I had an interesting discussion with a close friend who is working for a financial advisory company in Mumbai. She is brilliant and very focused on customer service. She probably carries that focus from her Kotak Bank days. She is also very aware of new products being launched in the markets and identifies the best for her clients.
We were one day discussing about how the stock market down turn would also have an effect on Mutual Funds and their returns because end of the day a Mutual Fund(MF) is nothing but collective investment in stocks. And their might be a flight of customers or stoppages in SIPs leading to a cascading effect in the markets. The differentiation is very little between various MF schemes. And to prove my point pick up the annual report of HDFC Bank and you will see two glaring things:-
A. Today it is a foreign owned bank by proxy. The majority holding is of various FIIs. A large number of Indians missed out buying into this wealth creation machine.
B. Every MF worth its salt has invested its funds in HDFC Bank. Therefore, if share price of HDFC Bank falls, it not only affects my sister who owns shares of HDFC Bank but also the NAV of the unit of MF which her son has bought into and which has HDFC Bank in its portfolio.
70% shares held in almost any MF portfolio are common. So, by simple logic, 70% of returns of all MF shall be same. The alpha or delta or gamma or theta , whatever greek mumbo jumbo alphabet you wish to assign to the variable returns will be the result of those 30% different stocks held in various portfolios.

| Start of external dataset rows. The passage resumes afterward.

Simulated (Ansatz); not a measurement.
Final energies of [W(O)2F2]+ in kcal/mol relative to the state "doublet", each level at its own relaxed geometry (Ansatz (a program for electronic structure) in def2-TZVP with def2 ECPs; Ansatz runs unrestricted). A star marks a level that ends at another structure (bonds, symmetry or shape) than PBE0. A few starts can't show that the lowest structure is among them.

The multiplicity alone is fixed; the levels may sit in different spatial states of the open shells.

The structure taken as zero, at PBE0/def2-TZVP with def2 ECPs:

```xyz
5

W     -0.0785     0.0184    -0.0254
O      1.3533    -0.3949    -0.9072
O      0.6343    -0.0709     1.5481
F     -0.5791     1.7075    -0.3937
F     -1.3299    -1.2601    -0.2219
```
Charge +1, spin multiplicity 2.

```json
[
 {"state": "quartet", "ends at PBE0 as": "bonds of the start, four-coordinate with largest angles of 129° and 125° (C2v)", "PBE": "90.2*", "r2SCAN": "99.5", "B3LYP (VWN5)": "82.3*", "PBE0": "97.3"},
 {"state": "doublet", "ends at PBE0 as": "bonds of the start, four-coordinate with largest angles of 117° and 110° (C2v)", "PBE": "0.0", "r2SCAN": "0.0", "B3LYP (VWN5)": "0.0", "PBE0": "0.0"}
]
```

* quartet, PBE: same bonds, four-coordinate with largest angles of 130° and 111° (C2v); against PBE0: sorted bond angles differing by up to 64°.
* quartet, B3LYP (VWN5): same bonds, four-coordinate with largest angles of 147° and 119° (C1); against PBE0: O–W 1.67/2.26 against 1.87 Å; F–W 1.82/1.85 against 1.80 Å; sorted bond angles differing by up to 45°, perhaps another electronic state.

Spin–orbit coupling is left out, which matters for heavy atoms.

So when we were discussing that MFs shall also see a dip in their performance and may have an effect on SIPs/subscriptions, she differed from my views. And we have a long term understanding of agreeing to disagree on issues. Her view was that MFs are different and SIPs of her clients will not be affected. My view was that the MF SIPs and investments in direct stocks are same thing. We stuck to our guns at that moment. But I guess I was wrong because I did not include the behavioural angle of investor psyche into it. Psychologically, direct investments have a bigger involvement for us and those losses pain us a lot, as Kahneman has proved. The responsibility of the good or bad decision is solely mine. So the pain is more. Whereas, MFs because they are a diffused product where in the investment decisions are taken by a third party and either I do not remember or have never cared to find out the portfolio of stocks which it has invested in, the process establishes a barrier for me. I never ever get a real sense of loss due to three reasons:-
A. The quantum of loss in NAV of a MF unit is spread out over a large basket of stocks and is therefore 5 to 20 paise per unit on a daily basis. Although, if I hold 1 lakh units, even a 20 paise reduction in NAV will imply my value reducing by Rs20000/- in a day, but that we ignore.
B. I don’t monitor the NAV of a MF on a daily basis whereas through various apps available, I track my portfolio value of direct stocks, five times a day leading to more discomfort and pain.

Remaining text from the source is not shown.